BERLIN — Jewish life around the world is under attack once again by ‘‘classic traditional antisemitism,’’ according to a report by an Israeli university released Wednesday.

While acts of violent anti-Semitism dropped 9 percent from 2016 to 2017, other incidents such as abuse and harassment are on the rise and have led to a ‘‘certain corrosion of Jewish life.’’

The study blames the surge on ‘‘the constant rise of the extreme right, a heated anti-Zionist discourse in the left, accompanied by harsh antisemitic expressions, and radical Islamism.’’

In its latest assessment. Kantor Center for the Study of Contemporary European Jewry at Tel Aviv University says ‘‘Europe’s largest Jewish communities are experiencing a normalization and mainstreaming of antisemitism not seen since the Second World War.’’

‘‘There has been an increase in open, unashamed, and explicit hatred directed against Jews. The Jew as exploiter, the Jew as killer, the Jew as banker. It is like we have regressed 100 years,’’ the president of the European Jewish Congress, Moshe Kantor, was quoted as saying in a statement.

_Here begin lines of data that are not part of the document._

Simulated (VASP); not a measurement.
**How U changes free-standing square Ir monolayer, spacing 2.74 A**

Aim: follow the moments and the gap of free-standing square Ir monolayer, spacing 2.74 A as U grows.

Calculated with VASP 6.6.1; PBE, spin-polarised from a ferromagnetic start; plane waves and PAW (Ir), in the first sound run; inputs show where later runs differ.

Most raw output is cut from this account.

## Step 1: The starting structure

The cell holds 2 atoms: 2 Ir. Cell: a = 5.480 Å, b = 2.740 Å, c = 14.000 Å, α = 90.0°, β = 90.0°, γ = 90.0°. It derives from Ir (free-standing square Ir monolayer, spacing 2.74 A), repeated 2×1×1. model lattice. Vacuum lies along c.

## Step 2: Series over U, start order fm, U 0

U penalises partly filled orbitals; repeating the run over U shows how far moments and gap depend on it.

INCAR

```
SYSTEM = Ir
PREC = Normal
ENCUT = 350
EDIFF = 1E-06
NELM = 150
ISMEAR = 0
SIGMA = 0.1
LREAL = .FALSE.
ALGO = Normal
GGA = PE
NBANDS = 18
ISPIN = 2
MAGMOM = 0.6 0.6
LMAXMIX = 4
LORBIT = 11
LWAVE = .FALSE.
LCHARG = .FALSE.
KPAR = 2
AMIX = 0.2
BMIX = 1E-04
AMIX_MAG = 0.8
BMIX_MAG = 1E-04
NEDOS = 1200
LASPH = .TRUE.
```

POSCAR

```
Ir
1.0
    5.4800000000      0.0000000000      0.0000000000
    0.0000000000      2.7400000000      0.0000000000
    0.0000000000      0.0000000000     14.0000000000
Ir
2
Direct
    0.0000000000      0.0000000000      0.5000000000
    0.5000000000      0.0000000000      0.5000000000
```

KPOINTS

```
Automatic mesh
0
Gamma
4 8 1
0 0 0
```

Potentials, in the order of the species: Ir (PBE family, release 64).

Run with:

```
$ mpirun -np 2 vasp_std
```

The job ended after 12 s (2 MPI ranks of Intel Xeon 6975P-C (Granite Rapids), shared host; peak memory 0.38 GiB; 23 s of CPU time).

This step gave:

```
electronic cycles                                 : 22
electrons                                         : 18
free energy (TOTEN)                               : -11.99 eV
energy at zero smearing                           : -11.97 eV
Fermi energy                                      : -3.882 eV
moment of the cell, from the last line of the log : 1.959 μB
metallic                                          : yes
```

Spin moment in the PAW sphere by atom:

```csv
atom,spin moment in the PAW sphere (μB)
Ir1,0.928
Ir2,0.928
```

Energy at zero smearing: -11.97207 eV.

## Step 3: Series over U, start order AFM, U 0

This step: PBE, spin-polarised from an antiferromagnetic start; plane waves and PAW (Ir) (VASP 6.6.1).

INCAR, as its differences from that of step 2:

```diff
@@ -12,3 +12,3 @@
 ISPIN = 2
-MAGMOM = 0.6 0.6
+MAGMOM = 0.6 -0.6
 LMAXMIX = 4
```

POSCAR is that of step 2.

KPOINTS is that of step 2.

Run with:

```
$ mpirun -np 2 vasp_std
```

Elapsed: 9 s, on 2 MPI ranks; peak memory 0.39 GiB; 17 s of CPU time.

In recent weeks, thousands marched in London against what they perceive to be blatant anti-Semitism in Britain’s mainstream Labour Party. In France, the Paris prosecutor’s office is investigating whether anti-Semitism was a motivation for the killing of an 85-year-old Holocaust survivor. There has also been a string of anti-Semitic incidents in German schools in recent weeks. And in Poland, a renowned anti-racism activist was recently branded a traitor after speaking out against a controversial anti-defamation law concerning Holocaust complicity.

‘‘The result is of a Jewish community in many places around the world living in fear,’’ Kantor was quoted as saying in a statement.